You have the feeling your website is slow? Some process is taking too long, something is not loading fast enough? Of course, there might be a script or maybe just a few lines of php slowing it down – but which part of the script is it? If you are witnessing for example speed problems with a WordPress Plugin, chances are that the plugin runs some loop inside a loop and/or maybe sending too many database queries. Reducing the number of database mySQL queries can dramatically speed up your page load time – but that will be subject of a different article. Anyways – all we need to know now is that there are ways to find out, which script or which plugin is executing slow – and how long it actually takes, to execute that particular piece of code.
Debugging or optimizing a script can be a time consuming task to do – so we’ll focus on those parts, that are the ‘most expensive’ ones – meaning the slowest ones. To find ‘time bandits’ inside your code all you basically have to do is start a timer before the suspicious script / plugin / module is executed – and then stop the timer once the script has done its job. And with PHP at hand it is not really complicated to measure the time that has past executing a piece of code – PHP code that is. Microtime to the rescue!

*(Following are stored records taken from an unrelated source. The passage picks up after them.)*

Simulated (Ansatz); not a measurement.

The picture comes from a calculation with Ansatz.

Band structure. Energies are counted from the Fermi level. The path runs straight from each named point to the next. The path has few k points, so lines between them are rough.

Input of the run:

First you need to define a variable for the timer and start the timer before the script is executed like this:
$start_timer = microtime(true);
Then you stop the timer, after the script is executed like this:
$time_passed = microtime(true) - $start_timer;
You could then print the time that passed with a simple echo command:
echo("The script needed ".$time_passed." seconds to execute.");
If you want to round that number off to two positions behind the decimal point, you simply add the round command like this:
echo("The script needed ".round($time_passed, 2)." seconds to execute.");
So if you put everything together, it could look like this:
$start_timer = microtime(true); // the suspicious code goes here while … { } $time_passed = microtime(true) - $start_timer; echo("The script needed ".round($time_passed, 2)." seconds to execute.");
PS: You may ask if speed optimization pays off? Is loading speed a SEO criteria? Is a slow loading website bad for SEO? And/or is a slow site bad for UX? All these questions can be answered YES. Good luck!